Ingesting and Processing Data — CareerAlign GCP PDE

01

Pipeline Planning

Sources and Sinks

Every data pipeline has sources (where data comes from) and sinks (where it goes). For the exam, know which GCP services serve as common sources and sinks:

Source Type	GCP Services	External Sources
Streaming	Pub/Sub, Bigtable change streams, Datastream CDC	Kafka (Confluent), IoT devices, webhooks
Batch files	Cloud Storage (CSV, JSON, Avro, Parquet, ORC)	S3, SFTP, on-prem file systems
Databases	Cloud SQL, Spanner, AlloyDB, Firestore	Oracle, SQL Server, MySQL, PostgreSQL
SaaS/APIs	BigQuery Data Transfer Service connectors	Google Ads, Salesforce, SAP

Encryption in Transit and at Rest

All data moving between GCP services is encrypted in transit by default using TLS. For data flowing between on-premises and GCP, use Cloud VPN or Cloud Interconnect for encrypted private connectivity.

Best Practice

Use Private Google Access to let VMs without external IPs access GCP APIs. For Dataflow workers, enable --usePublicIps=false to keep all data flow on Google's internal network.

02

Apache Beam and Dataflow

The Beam Programming Model

Apache Beam provides a unified model for both batch and streaming. The key abstractions are:

Pipeline

The container for the entire data processing workflow. You create a Pipeline, add transforms, and run it on a runner (Dataflow, Spark, Flink, Direct).

PCollection

An immutable, distributed dataset. Can be bounded (batch) or unbounded (streaming). Elements can be any serializable type.

PTransform

An operation that takes one or more PCollections as input and produces one or more PCollections as output. ParDo, GroupByKey, CoGroupByKey, Flatten, Partition.

Runner

Executes the pipeline. DataflowRunner (GCP), SparkRunner, FlinkRunner, DirectRunner (local testing). The pipeline code is runner-agnostic.

Core Transforms

Transform	Description	Use Case
ParDo	Generic parallel processing. Apply a DoFn to each element.	Filtering, parsing, enrichment, any element-wise operation
GroupByKey	Group values by key (like SQL GROUP BY). Requires KV pairs.	Aggregation, sessionization, per-user stats
CoGroupByKey	Join multiple PCollections by key (like SQL JOIN).	Enriching stream with lookup data, multi-source joins
Combine	Reduce elements: globally, per-key, or per-window.	Sum, average, count, top-N
Flatten	Merge multiple PCollections into one.	Union of multiple data sources
Partition	Split a PCollection into multiple outputs by a function.	Routing: valid records vs errors, region-based splits
Side Inputs	Additional read-only data available to a ParDo.	Lookup tables, configuration, ML model parameters

Complete Pipeline Example

import apache_beam as beam
from apache_beam.options.pipeline_options import PipelineOptions

class ParseEvent(beam.DoFn):
    """Parse JSON event and add derived fields."""
    def process(self, element):
        import json
        record = json.loads(element)
        record['event_hour'] = record['timestamp'][:13]
        yield record

class FilterValid(beam.DoFn):
    """Filter out invalid records."""
    def process(self, element):
        if element.get('user_id') and element.get('amount', 0) >= 0:
            yield beam.pvalue.TaggedOutput('valid', element)
        else:
            yield beam.pvalue.TaggedOutput('invalid', element)

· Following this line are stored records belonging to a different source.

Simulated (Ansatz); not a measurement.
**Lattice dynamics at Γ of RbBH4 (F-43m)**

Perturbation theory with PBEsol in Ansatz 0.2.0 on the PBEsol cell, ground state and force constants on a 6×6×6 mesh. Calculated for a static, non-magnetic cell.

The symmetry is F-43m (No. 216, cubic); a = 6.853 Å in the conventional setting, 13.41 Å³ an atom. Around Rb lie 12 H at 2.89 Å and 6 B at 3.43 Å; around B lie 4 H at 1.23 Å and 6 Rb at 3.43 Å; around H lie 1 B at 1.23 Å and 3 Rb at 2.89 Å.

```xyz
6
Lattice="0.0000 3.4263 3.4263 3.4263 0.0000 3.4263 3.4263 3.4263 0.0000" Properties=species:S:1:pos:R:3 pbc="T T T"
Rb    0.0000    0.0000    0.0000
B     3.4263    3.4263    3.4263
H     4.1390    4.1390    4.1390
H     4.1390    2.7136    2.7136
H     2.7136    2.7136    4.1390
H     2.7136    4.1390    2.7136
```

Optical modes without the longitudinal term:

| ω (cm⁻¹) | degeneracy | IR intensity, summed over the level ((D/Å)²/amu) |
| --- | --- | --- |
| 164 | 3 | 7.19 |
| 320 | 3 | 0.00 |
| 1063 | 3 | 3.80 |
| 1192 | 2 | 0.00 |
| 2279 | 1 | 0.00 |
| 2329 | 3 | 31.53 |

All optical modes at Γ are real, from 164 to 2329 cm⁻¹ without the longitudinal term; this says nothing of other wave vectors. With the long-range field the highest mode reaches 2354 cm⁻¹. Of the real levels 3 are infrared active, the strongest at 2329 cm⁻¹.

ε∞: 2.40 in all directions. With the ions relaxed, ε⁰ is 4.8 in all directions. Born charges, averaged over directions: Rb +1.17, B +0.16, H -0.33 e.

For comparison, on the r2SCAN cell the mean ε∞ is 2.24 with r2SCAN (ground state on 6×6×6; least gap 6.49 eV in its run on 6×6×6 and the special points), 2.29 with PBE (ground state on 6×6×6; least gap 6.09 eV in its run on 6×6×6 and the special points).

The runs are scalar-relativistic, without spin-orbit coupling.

options = PipelineOptions([
    '--runner=DataflowRunner',
    '--project=my-project',
    '--region=us-central1',
    '--temp_location=gs://my-bucket/temp',
    '--staging_location=gs://my-bucket/staging',
    '--streaming',                      # Enable streaming mode
    '--autoscaling_algorithm=THROUGHPUT_BASED',
    '--max_num_workers=20',
    '--usePublicIps=false',             # Private workers
])

with beam.Pipeline(options=options) as p:
    # Read from Pub/Sub
    events = (
        p
        | 'ReadPubSub' >> beam.io.ReadFromPubSub(
            topic='projects/my-project/topics/events')
        | 'Decode' >> beam.Map(lambda x: x.decode('utf-8'))
        | 'Parse' >> beam.ParDo(ParseEvent())
    )

    # Split into valid and invalid
    tagged = events | 'Validate' >> beam.ParDo(FilterValid()).with_outputs('valid', 'invalid')

    # Write valid events to BigQuery
    tagged.valid | 'WriteBQ' >> beam.io.WriteToBigQuery(
        table='my-project:dataset.events',
        schema='user_id:STRING,amount:FLOAT,timestamp:TIMESTAMP,event_hour:STRING',
        write_disposition=beam.io.BigQueryDisposition.WRITE_APPEND,
        insert_retry_strategy=beam.io.gcp.bigquery_tools.RetryStrategy.RETRY_ON_TRANSIENT_ERROR,
        method=beam.io.WriteToBigQuery.Method.STREAMING_INSERTS,
    )

    # Write invalid to dead-letter table
    tagged.invalid | 'WriteErrors' >> beam.io.WriteToBigQuery(
        table='my-project:dataset.events_errors',
        schema='user_id:STRING,amount:FLOAT,timestamp:STRING',
        write_disposition=beam.io.BigQueryDisposition.WRITE_APPEND,
    )

Exam Tip

Dataflow provides exactly-once processing for streaming pipelines (via checkpointing). Key flags: --streaming enables unbounded mode, --autoscaling_algorithm=THROUGHPUT_BASED enables auto-scaling, and --usePublicIps=false keeps workers on the private network.

03

Dataproc and Apache Spark

Cluster Mode vs Serverless

Feature	Dataproc Cluster	Dataproc Serverless
Management	You manage cluster lifecycle	Fully managed, no cluster
Startup time	~90 seconds	~60 seconds
Autoscaling	Configurable autoscaling policies	Automatic
Custom images	Yes (custom init actions, packages)	No (use custom containers)
Cost	Pay for cluster uptime + Dataproc fee	Pay per DCU-hour consumed
Best for	Long-running clusters, custom environments	Ad-hoc Spark SQL, short batch jobs
Preemptible VMs	Yes (secondary workers)	N/A

# Create an ephemeral Dataproc cluster, run a job, delete it
gcloud dataproc clusters create my-cluster \
  --region=us-central1 \
  --num-workers=4 \
  --worker-machine-type=n2-standard-8 \
  --num-secondary-workers=8 \
  --secondary-worker-type=preemptible \
  --autoscaling-policy=my-policy \
  --enable-component-gateway \
  --optional-components=JUPYTER,HIVE_WEBHCAT \
  --initialization-actions=gs://my-bucket/init/install-deps.sh \
  --max-idle=30m          # Auto-delete after 30 min idle

# Submit a PySpark job
gcloud dataproc jobs submit pyspark \
  --cluster=my-cluster \
  --region=us-central1 \
  --py-files=gs://my-bucket/libs/utils.py \
  gs://my-bucket/jobs/transform.py \
  -- --input=gs://raw-data/ --output=gs://processed/

# Dataproc Serverless (no cluster to manage)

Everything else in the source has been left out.